The Miami Herald
February 9, 2001

U.S. duo accuses Cuba of ID theft

Castro spies used profiles, court told

 BY ALFONSO CHARDY

 The Cuban government stole the identities of two South Florida men -- a truck
 driver and a valet -- and used them to provide false documents for two Cubans
 now on trial as spies, according to court testimony Thursday.

 Osvaldo Reyna, a truck driver from Broward, and Daniel Cabrera, a condominium
 valet from West Palm Beach, told jurors their U.S. passports and driver licenses
 were duplicated and copies assigned to defendants Fernando González and
 Gerardo Hernández. The duplication, Reyna and Cabrera testified, occurred after
 they submitted their original documents to the Cuban government to obtain visas
 to visit Cuba.

 While federal investigators had previously acknowledged that some of the
 accused Cuban spies on trial used altered or fake documents, it was the first time
 the government documented how Havana may have procured those papers.

 According to testimony, the method was simple: copying legitimate documents.
 What neither prosecution witnesses Reyna and Cabrera nor the prosecutors
 explained was how Cuba managed to copy the documents so precisely.

 SIMILAR APPEARANCE

 The duplicated documents, shown in court, looked like the originals except that
 the pictures of Reyna and Cabrera had been replaced by those of González and
 Hernández.

 Hernández is considered the lead defendant in the trial. He is accused of being
 the ringleader among a group of secret agents ostensibly assigned to infiltrate
 U.S. military installations and Cuban exile organizations.

 He is also specifically charged with conspiring to help ``bring about the murders''
 of four people who died Feb. 24, 1996, when Cuban MiGs shot down two Brothers
 to the Rescue aircraft in the Florida Straits.

 González is charged with being an unregistered foreign agent, one of five Cubans
 allegedly sent to South Florida in the 1990s.

 Attorneys for the defendants do not dispute that their clients worked for the Cuban
 government. Their defense is that their clients kept an eye on exiles plotting
 ``terrorist'' attacks against Cuba.

 But government prosecutors have said the accused spies had fake documents to
 harm U.S. national security.

 Reyna, 40, said that in the mid-1990s he supplied his U.S. passport and Florida
 driver license to a travel agency in Miami to secure a Cuban visa to visit his family
 for the first time since leaving the island in 1980.
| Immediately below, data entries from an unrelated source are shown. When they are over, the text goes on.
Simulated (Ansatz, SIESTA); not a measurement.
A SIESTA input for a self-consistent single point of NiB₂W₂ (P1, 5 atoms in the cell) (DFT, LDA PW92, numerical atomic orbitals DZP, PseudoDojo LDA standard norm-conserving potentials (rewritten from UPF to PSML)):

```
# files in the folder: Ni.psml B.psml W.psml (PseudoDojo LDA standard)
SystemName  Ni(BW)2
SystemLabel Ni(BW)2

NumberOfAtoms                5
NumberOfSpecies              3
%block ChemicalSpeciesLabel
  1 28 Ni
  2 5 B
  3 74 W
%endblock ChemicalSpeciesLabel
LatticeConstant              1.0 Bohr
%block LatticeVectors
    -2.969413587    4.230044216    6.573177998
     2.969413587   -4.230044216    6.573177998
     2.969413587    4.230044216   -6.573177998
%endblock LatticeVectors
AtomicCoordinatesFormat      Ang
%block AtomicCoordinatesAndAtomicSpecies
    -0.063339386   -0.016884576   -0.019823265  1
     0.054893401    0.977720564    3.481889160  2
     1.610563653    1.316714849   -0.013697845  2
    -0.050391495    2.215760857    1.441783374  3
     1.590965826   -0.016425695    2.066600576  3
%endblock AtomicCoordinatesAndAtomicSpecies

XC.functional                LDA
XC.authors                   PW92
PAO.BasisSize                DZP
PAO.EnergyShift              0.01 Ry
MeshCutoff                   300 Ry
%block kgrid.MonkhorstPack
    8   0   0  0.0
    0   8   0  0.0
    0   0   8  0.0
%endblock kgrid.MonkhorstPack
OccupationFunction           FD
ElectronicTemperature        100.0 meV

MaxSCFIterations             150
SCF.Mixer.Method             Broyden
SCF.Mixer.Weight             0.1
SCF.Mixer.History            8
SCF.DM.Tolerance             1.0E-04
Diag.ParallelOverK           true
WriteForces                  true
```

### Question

 After Cuba approved his visa, Reyna said, his documents were returned in an
 envelope bearing the name and address of the Cuban Interests Section in
 Washington.

 Reyna said that on arrival in Havana, a Cuban official awaited him to obtain
 additional information.

 ``He asked me for all the addresses where I had ever lived in the United States,''
 Reyna testified. ``He also wanted all telephone numbers, ZIP Codes and names of
 family members.''

 FAKE STAMPS ENTERED

 The duplicated passport contained arrival and departure stamps from Spain,
 Jamaica and Venezuela -- countries Reyna said he had never visited.

 Cabrera, 39, told a somewhat similar story except that his duplicated passport
 was not signed.

 In cross-examination, Paul McKenna -- Hernández's lawyer -- got Cabrera to
 acknowledge he had no direct knowledge that Hernández had used the
 documents.

 ``I mean, it wasn't even signed,'' McKena said, referring to the passport that also
 bore stamps from countries Cabrera said he had never visited.

 ``No, sir,'' Cabrera said. ``No signature on it.''

 In other trial developments, McKenna complained to Judge Joan Lenard that
 Brothers to the Rescue leader José Basulto, a potential witness, has violated
 court orders not to talk to reporters because he gave a news conference
 Wednesday.

 Basulto, reached by phone, said his news conference was not related to the trial.
 He said it was to announce plans to drop leaflets Feb. 24 over the Florida Straits
 to mark the anniversary of the 1996 shootdown.